John C. “Chuck” Chalberg is professor emeritus of history at Normandale Community College in the Twin Cities. He is the author of Rickey and Robinson: The Preacher, the Player, and America’s Game and Emma Goldman: American Individualist. Over the weekend the Star Tribune ran Chuck’s column “‘No Kings’ but for the kingly presidents we’ve already had?” In this column Chuck pierces leftist pieties with an admirably light touch and well-aimed mockery. We are grateful for Chuck’s permission to post it here:
These “No Kings” demonstrations of recent weeks are certainly very much in the American tradition, aren’t they? How could they not be, since we once fought a war to rid ourselves of rule under the thumb of King George III of England? But wait a minute. Strangely enough, such rallies — and placards — seem to pretty much be a new thing. How to explain it?

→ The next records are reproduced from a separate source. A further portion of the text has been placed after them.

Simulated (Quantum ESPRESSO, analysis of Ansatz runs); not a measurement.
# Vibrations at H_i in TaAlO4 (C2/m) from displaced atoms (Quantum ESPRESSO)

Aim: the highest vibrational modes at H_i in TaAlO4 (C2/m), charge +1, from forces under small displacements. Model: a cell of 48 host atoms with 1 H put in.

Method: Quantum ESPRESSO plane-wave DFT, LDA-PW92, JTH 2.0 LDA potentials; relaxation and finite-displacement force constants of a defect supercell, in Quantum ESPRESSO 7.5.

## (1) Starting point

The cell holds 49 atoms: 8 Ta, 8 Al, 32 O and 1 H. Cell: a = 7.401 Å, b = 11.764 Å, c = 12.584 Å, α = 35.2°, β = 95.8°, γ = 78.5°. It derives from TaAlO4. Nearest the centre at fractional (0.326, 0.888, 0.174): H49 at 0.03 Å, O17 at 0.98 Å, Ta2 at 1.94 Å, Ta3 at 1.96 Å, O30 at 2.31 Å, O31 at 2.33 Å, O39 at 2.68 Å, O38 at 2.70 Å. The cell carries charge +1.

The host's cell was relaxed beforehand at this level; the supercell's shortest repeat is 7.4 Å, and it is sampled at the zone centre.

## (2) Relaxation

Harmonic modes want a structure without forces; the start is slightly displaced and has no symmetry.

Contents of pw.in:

Maybe the answer goes something like this. Right from the outset we have expected and appreciated energy on the part of our chief executives. In fact, that very word “energy,” as in presidents exhibiting such, appears in the Federalist Papers defense and promotion of an independent, perhaps even a sometimes kingly, executive.
That expectation — and appreciation — is reflected in our rankings of “great” and “near great” presidents. Pick your poll among historians and who appears at the top of such lists. It might be either Washington, Lincoln or Franklin D. Roosevelt. No matter who leads that short list, the other two would likely rank no worse than No. 2 or 3.
Harvard historians Arthur Schlesinger Sr. and Arthur Schlesinger Jr. both asked their fellow academics to rank American presidents. The senior Schlesinger did so in 1948, and his son followed suit many years later. Leading the “great” on both lists was the aforementioned threesome, who were followed by Wilson, Jackson and Jefferson. Remember when Minnesota’s DFL would hold its annual Jefferson-Jackson Day dinner?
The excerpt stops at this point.